FEDORA is Looking to Change How Dance is Funded in Europe—and Giving Major Prizes Along the Way
What do Alexei Ratmansky and rising Israeli star Sharon Eyal have in common? Both have had creations partly funded by an innovative new organization: FEDORA, which was launched in 2014 as a tribute to composer Rolf Liebermann by French arts patron Jérôme-François Zieseniss to promote innovation and collaboration in ballet and opera across Europe.
Since then, this Paris-based funding organization has built a network of 80 members, most of them opera houses and companies, from 20 countries. Every year, it awards a Prize for Ballet (as well as a sister Prize for Opera) to an upcoming new production by one of these institutions, elected by a jury of professionals; the dance award, sponsored by Van Cleef & Arpels, is worth €100,000, or approximately $118,000. This year, it went to the William Forsythe–choreographed A Quiet Evening of Dance, which premieres at London’s Sadler’s Wells in October.
FEDORA aims to plug a gap in European arts funding: While public support for the performing arts has traditionally been strong on the continent, private giving isn’t nearly as common as it is in the U.S. Following the 2008 economic crisis, however, government funding has declined in many countries. “The mind-set of philanthropy isn’t as established here, so a certain education has to be done to build awareness,” says Edilia Gänz, the director of FEDORA.
Past winners make up a diverse group, from Ratmansky’s The Sleeping Beauty (co-produced by American Ballet Theatre and Milan’s La Scala) to Eyal and Gai Behar’s Love Chapter 2 and French choreographer Christian Rizzo’s Le syndrome ian. “The only criteria is that it needs to be newly commissioned or reinterpreted work, made by an artistic team from different backgrounds, and it has to be a coproduction, in order to encourage the work’s international mobility,” says Gänz.
One unusual feature of FEDORA is that unlike most prizes, it is awarded to projects ahead of their premieres. “We’re supporting ideas, the risk involved in making new work,” Gänz says. “It also helps the institutions to find and detail their pitch.”
The European Union has already recognized the value of FEDORA’s outlook: In 2017, the organization was awarded $2.35 million over four years as part of the EU’s Creative Europe program in order to develop new initiatives, beginning with an online funding platform, which went live earlier this year. As part of it, in addition to the annual Prize for Ballet, nominated projects will benefit from a crowdfunding campaign, to promote individual giving.

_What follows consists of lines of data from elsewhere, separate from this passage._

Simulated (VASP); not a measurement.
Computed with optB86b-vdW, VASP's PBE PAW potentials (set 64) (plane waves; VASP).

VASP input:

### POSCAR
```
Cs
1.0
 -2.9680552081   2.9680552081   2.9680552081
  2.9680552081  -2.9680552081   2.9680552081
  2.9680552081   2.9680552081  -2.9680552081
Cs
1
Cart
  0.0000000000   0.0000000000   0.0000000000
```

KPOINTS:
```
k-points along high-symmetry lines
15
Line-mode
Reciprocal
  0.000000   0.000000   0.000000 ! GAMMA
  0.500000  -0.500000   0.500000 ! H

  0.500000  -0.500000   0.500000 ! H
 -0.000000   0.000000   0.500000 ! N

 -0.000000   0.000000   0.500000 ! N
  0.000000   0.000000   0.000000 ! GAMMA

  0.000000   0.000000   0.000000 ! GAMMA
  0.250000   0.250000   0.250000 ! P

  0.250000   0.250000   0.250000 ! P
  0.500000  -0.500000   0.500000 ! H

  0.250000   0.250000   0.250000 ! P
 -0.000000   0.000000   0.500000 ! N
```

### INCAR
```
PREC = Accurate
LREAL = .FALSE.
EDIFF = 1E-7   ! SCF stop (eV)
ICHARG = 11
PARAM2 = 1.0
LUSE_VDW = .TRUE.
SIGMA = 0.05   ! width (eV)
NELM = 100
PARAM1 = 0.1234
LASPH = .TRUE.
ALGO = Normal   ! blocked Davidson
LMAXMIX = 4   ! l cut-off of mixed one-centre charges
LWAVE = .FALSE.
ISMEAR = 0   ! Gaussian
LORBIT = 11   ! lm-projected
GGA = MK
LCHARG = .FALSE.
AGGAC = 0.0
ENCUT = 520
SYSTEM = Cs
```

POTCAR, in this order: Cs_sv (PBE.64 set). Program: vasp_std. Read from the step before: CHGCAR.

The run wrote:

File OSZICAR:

There is still a ways to go for this mixed-funding model to become the norm in Europe. This spring’s trial run of the crowdfunding campaign raised small amounts of money for projects by Forsythe, Emanuel Gat Dance, Birmingham Royal Ballet and the Czech Republic’s National Theatre Brno. “It is still fairly new, and there are obstacles,” says Gänz. “But we want to show that philanthropy is essential to encourage innovation.”